So I went back to mod_musicindex while I kept looking for alternatives. One of the quirks with mod_musicindex that I found, was its rendering of proper unicode characters. I jumped into the #apache IRC channel on Freenode to ask for some guidance with respect to “tricking” the right charset to be used (for example, Björk was showing up as B?ork) and one of the lurkers in #apache asked if I’d ever heard of “Ampache” before. I hadn’t, so I trundled over and installed a copy.

The installation was really clunky and challenging, and I had to go into the code at one point and gut out a check which was throwing an error, because it made assumptions about my Apache setup that were just not valid.

I installed that, configured it, added a “catalog” (what ampache calls a collection of your music) to begin navigating through the interface.

In doing so, I realized that there were still quite a few mp3 flies with the wrong ID3v2 metadata or missing/incorrect album covers.
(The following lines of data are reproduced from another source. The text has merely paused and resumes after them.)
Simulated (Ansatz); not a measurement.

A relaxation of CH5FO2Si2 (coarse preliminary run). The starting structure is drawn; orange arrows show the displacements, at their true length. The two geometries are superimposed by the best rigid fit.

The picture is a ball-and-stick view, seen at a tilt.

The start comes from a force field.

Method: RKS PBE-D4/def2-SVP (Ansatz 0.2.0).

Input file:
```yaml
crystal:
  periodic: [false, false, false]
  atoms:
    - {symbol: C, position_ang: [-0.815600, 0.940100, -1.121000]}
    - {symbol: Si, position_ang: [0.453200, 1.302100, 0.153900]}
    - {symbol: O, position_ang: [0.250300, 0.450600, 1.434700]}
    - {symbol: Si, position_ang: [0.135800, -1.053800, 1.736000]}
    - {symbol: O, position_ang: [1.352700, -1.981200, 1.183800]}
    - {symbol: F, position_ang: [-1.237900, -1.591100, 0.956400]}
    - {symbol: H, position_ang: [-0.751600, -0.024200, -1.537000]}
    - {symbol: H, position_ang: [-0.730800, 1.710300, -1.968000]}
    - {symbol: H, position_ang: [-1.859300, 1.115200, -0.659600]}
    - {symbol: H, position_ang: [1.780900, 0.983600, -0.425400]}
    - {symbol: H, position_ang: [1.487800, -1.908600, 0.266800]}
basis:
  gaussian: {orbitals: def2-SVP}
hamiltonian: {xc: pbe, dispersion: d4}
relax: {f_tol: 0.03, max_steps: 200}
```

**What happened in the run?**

So that’s where I am now. I’m using a combination of Ampache + TagTuner to go through my entire MP3 collection and “normalizing” all of the data in each file. It’s long and drawn out work, but ultimately beneficial, since I only have to do it once.

And when I get back on the train to NY again and “Shaggy” is working, I can show him this system and see if it would be useful for his own DJ rig or parties.

THAT, is yak shaving in the true sense and spirit of the term.